And those are the GOOD examples.
Here are little videos - with more close-ups at each spot - of the generic semiconductor manufacturing process -
How Semiconductors Are Made | Renesas Electronics
In that, they constant mention lithography and etching.
For practical purposes of this discussion - semiconductors are made with a high-tech printing process (with some cutting / etching).
If you've seen a lot of Sunday funnies with lots of variation on the colors lining up - you've got the right idea of what's really going on.
Especially if you think in terms of printing with metal on a microscopic scale.
System speeds are the designed-for, rated speeds. Overclocking is only possible because often that printing process is even better than needed.
But that amount of _better_ varies insanely from lot to lot, and even from one side of the wafer to the other. (You've looked at the little vids, so you know what a wafer is.)
This is why the kernel devs supporting overclocking won't commit to any one number - it's
unpossible to find, specify or characterize.
When your phone ran faster with a slower clock speed, it simply meant that you stopped stressing some devices or class of devices somewhere on the motherboard. And that was without question the kind of stress that lowers your devices' reliability and lifetime.

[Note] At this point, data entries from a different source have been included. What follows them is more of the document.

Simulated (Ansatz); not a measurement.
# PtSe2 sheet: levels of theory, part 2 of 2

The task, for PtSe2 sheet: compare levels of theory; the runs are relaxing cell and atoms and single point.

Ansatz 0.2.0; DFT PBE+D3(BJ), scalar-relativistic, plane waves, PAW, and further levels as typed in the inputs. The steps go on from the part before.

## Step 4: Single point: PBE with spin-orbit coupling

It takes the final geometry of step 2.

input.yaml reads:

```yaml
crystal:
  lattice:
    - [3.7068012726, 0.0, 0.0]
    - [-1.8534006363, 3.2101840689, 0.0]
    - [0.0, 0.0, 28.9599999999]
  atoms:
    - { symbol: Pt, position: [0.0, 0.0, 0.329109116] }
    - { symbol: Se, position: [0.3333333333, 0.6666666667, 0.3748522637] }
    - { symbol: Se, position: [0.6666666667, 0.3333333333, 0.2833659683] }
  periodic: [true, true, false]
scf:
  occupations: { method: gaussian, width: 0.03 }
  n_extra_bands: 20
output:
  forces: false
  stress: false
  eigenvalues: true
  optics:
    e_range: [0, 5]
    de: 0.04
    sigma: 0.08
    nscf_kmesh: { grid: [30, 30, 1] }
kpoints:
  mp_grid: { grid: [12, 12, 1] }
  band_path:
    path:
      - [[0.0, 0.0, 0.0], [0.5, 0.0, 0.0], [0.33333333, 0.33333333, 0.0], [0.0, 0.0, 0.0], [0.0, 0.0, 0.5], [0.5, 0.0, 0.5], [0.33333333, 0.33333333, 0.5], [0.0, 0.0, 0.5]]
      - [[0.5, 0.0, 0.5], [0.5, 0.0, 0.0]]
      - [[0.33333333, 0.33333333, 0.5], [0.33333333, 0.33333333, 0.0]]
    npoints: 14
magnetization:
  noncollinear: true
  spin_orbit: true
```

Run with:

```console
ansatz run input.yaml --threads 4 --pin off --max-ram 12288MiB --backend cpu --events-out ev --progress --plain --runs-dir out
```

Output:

It's entirely possible that your overclocking experiments - similar I am sure to what so many others are doing - may have no long-term adverse effects.
But being a reliability freak, you couldn't pay me to overclock.
And to repeat the answer to original call for opinion - without a doubt, there's no one right number, but I've seen others advocate 1.15 as safe. How they arrived at that, I don't know, but I have seen it.